Luke Wright admits he was relieved to receive a call-up to the England squad for the ICC World Twenty20 and now has his sights set on building on his match-winning effort against Afghanistan.
Wright equalled the highest-ever score by an Englishman in Twenty20 internationals in his side's opening fixture, blazing 99 not out from just 55 balls to help secure the defending champions' place in the Super Eights.
The Sussex all-rounder was a central figure when Paul Collingwood led England to their first, and still only, International Cricket Council global trophy in the Caribbean two years ago.
But only Ravi Bopara's loss of form opened the door to Wright, even after his own surge of runs for Sussex had convinced the selectors to name him in their final 15 for the defence of England's world title.
Speaking on making the cut for the Sri Lanka showpiece, Wright said: "When I was announced in the 30 originally, I was delighted with that - then just kept my fingers crossed I could keep scoring runs to force my way into the 15.
"Luckily that happened, and I was fairly relieved when I got the call to say I was in the 15.
"I suppose then when I joined up I was just desperate to get a chance, because I felt in the form of my life.
"Luckily, I've been given a go - and I suppose then it's about taking it.
"I hope so far I've done that, and it's now about building on this for the rest of the tournament."
Wright believes he, and England, have plenty more potential - and is hoping they will prove that again when they take on pre-tournament favourites India on Sunday.
There will be nothing other than winning momentum at stake in that fixture, because seedings will dictate against whom and where all qualifiers play.
Wright, however, is already looking forward to England's next opportunity to shine after racking up 196 for five and then bowling the opposition out for just 80 to set a new personal-best winning margin in this sprint format.

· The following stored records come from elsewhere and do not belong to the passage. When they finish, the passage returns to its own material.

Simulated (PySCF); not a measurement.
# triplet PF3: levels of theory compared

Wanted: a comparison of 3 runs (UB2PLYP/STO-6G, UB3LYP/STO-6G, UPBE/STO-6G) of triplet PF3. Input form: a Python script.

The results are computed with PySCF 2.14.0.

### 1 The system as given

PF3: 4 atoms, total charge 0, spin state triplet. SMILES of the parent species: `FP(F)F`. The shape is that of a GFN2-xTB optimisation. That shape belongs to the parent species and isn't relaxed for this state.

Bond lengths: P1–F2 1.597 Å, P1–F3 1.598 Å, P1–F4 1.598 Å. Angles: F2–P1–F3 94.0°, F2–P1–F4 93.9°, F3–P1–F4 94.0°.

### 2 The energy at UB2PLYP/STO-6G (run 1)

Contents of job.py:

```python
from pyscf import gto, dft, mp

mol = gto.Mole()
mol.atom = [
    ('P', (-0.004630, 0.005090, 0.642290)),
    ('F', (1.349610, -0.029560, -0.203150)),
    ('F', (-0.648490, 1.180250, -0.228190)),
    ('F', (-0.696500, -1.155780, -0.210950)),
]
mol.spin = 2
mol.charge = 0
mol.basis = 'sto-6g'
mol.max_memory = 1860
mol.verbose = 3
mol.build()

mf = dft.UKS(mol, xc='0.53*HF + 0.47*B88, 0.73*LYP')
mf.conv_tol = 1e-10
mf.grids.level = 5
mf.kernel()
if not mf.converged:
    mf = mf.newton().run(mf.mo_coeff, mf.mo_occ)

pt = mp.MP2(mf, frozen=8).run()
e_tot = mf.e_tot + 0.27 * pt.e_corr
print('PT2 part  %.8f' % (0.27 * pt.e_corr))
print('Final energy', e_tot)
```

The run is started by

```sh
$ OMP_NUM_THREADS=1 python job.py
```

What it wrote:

"I think with a performance like that it shows we are a dangerous side," he said.
"Naturally, the sub-continent sides are always going to be favourites in these conditions.
"But we've worked very hard on facing spinners, and we're quietly confident in the changing room.
"It's nice going into the next game knowing we're through. I don't think it will define whether we can win it (the tournament) or not.
"But obviously if we win that game, it will be another huge confidence boost."